As for resizing of buffers and images I’ve decided to not allow the sizes to diverge across different devices and GPUs. I thought about it and reached the conclusion that it will become too mind-boggling to keep track of, both for the user of the API, and for the person implementing new backends. At the moment I also don’t see any real use cases where it would be needed.

Scheduling, Execution and Synchronization

With resource creation and updating covered, it’s time to look at how we target execution of graphics, compute and transfer commands to happen on specific queues of specific GPUs.

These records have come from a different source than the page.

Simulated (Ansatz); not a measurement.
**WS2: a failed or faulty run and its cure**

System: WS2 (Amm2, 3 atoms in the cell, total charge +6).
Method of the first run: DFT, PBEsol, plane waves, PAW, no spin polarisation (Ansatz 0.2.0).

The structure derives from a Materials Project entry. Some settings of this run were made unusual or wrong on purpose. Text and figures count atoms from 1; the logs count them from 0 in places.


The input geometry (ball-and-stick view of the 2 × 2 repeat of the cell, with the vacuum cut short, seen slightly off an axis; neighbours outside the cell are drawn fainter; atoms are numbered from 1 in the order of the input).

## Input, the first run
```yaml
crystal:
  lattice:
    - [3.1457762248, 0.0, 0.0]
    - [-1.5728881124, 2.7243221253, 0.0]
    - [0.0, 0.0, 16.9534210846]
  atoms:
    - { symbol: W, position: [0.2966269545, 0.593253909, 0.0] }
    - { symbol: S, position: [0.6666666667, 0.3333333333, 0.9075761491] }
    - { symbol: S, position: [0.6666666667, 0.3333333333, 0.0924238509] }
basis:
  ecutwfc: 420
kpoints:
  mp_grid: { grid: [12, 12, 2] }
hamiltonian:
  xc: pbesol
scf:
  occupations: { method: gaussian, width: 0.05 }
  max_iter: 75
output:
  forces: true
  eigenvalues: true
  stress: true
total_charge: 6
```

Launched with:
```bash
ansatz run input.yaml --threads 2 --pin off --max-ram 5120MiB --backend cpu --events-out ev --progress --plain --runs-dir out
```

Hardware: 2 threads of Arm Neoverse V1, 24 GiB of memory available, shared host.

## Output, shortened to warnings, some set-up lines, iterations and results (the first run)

It’s not enough to only target specific GPUs, we also have different queues within each GPU that runs in parallel. There are three types of different queues: Graphics, Compute and Transfer (or Copy) queues. The number of queues on a GPU differ depending on hardware. With today’s hardware there is never more than one Graphics queue per GPU, but there can be any number of Compute and Transfer queues.

Here’s a quick sketch of what we are dealing with (reflecting the hypothetical device creation pseudo code from the example above):

Dispatching commands to GPUS.

On the left in the image above, the worker threads in the application are filling command buffers using the tm_renderer_command_buffer_api. Scheduling (i.e ordering) of the commands in these buffers is handled through the 64-bit sort key that was covered in my post about “Simple Parallel Rendering”.

When all command buffers (that have some kind of ordering interdependencies between them) are filled, they are submitted to the Render Backend. The Render Backend then translates the commands in the these buffers into graphics API calls, i.e it builds new graphics API specific command buffers that get submitted for execution on the various queues of the GPUs.

For this to work in practice we need two things,

  1. To be able to direct commands to target a specific queue within one or multiple GPUs.
  2. To be able to synchronize queues and GPUs with each other.

Directing Commands

In tm_renderer_command_buffer_api there are two functions for directing commands:

void (*bind_render_pass)(struct tm_renderer_command_buffer_o *inst, uint64_t sort_key, const struct tm_renderer_render_pass_bind_t *render_pass, uint32_t device_affinity_mask);

and

void (*bind_queue)(struct tm_renderer_command_buffer_o *inst, uint64_t sort_key, const struct tm_renderer_queue_bind_t *queue_bind, uint32_t device_affinity_mask);

Both functions takes a device_affinity_mask as argument, and similar to the create_() functions in the tm_renderer_resource_command_buffer_api it is used to specify which devices and GPUs that should be targeted. There’s one distinct difference though, when binding a render pass or queue we are also implicitly entering a “broadcast scope”, where all of the following commands will be directed according to the last bound device_affinity_mask.

bind_render_pass() is used for binding a set of render targets and will implicitly target the Graphics queue.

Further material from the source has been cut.